This afternoon I was waiting for a flight back to DC in the American Airlines

Admirals Club and decided to enjoy an alcoholic beverage. However, the (female)

bartender informed me that she did not have the ingredients for the amaretto sour I

had ordered. No problem, nothing unusual there, I would just order something else.

“What can you make that’s fruity,” I asked. “Nothing really,” was her response, “just

the hard stuff.” Did she have a Bacardi O or a Smirnoff Ice? Nope, and she pointed

me to the long line of beer bottles from which I could make a choice. I told her I’m

not a beer drinker and must have looked quite confused since I’ve never had such a

difficult time ordering a drink. She had an idea; she could make me a martini. Great!

I told her an apple martini would be fantastic. Oh, but she didn’t have the

ingredients to make an apple martini, just the regular one. Hmmm.

That’s when I got it – this bar was stocked for men. The hard liquor, the beer

selection, and the lack of a feminine selection of drinks made it abundantly clear

that American Airlines felt only men should be gracing their privileged club. Of

course that makes sense, since only men could possibly be successful enough to

afford the pricey club fees, right?

Beaded Sandals and Laptop Computers

So I took a quick glance around to see how many other women were in the club.

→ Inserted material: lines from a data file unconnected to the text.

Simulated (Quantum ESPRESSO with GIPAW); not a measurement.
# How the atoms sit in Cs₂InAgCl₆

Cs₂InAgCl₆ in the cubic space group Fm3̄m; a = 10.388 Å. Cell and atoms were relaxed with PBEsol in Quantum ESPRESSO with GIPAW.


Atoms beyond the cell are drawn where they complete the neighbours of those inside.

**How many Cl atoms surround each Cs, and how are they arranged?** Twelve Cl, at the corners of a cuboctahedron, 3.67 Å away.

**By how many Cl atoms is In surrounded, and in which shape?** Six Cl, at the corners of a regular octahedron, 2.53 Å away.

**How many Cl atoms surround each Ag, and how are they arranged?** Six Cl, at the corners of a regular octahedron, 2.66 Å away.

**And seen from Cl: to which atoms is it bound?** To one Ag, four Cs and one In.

There were quite a few. There was a mom with her kids. A few businesswomen were

pounding away at their computers and headphones connecting them to their cell

phones.

After this lengthy ordeal with the bartender, I settled for a coke, sauntered off to

rejoin my carry-ons, and opened my computer up to type this piece. Behind my

leather armchair sits a businesswoman eating a quick lunch. To my right is another

businesswoman with her high tech gadgets strung across a table while she works

from the airport between flights. She is dressed a bit more “butch” than the rest of

the women here, a step many women had to take just to make it in the business

world.

I refuse to conform though. I’m wearing my favorite beaded sandals, my turquoise

bracelet is dangling from my wrist just below my manicured hand and my hair is

long and flowing – not pulled back in a bun or business do. I look professional, but I

don’t look manly.

The Best Man for the Job Can Be a Woman

Whether in business, politics or society at large, women are more than capable of

integrating with feminine grace into areas previously restricted to men only. I know

it’s a dog eat dog world out there, but women have been putting up with those

same kind of dogs for a long time inside the house – so we have no problem dealing

with them outside of the house as well.

Women do not want, nor do we need, to be protected from the mean world. It

infuriates me to hear patronizing excuses from men for hiring a woman to do a job

they cannot do themselves instead of just resigning to the fact that they hired the

best man for the job and she is a woman.

No Backing Down

I will continue to frequent American Airlines Admirals Club and other such places

just to let the boys club know it’s time to take the “Girls Not Allowed” sign off the

door. It’s also time to get some feminine drinks in the bar. This is not a man’s world

anymore; it is a human world now. Women are not invading their space – we are

simply occupying space that rightfully belonged to us all along.

In a few minutes I’ll board my plane and sit in first class, where I can at least get an

amaretto and Sprite. It seems women are expected to travel first class, but not as

businesswomen. During my flight, I will start an article I was hired to write for a

businessman who has good ideas but doesn’t have a strong writing ability. How

ironic that I am not expected to function in the business world, yet the business

world needs me (and women like me) in order to function.

I refuse to back down one inch on my assertion that equality for women should flow

into every aspect of life. However, I also refuse to relinquish even one of my

feminine traits in my quest for equality. Inequality is the first injustice imposed on

women and the expectation to masculine conformity is the second injustice.

The small things like my experience today will change one by one as more and more

women take their rightful place in the world. Until then, I will politely request that

American Airlines start stocking their bars to accommodate the tastes of both men

and women. After all, a woman needs a good stiff (fruity) drink sometimes too.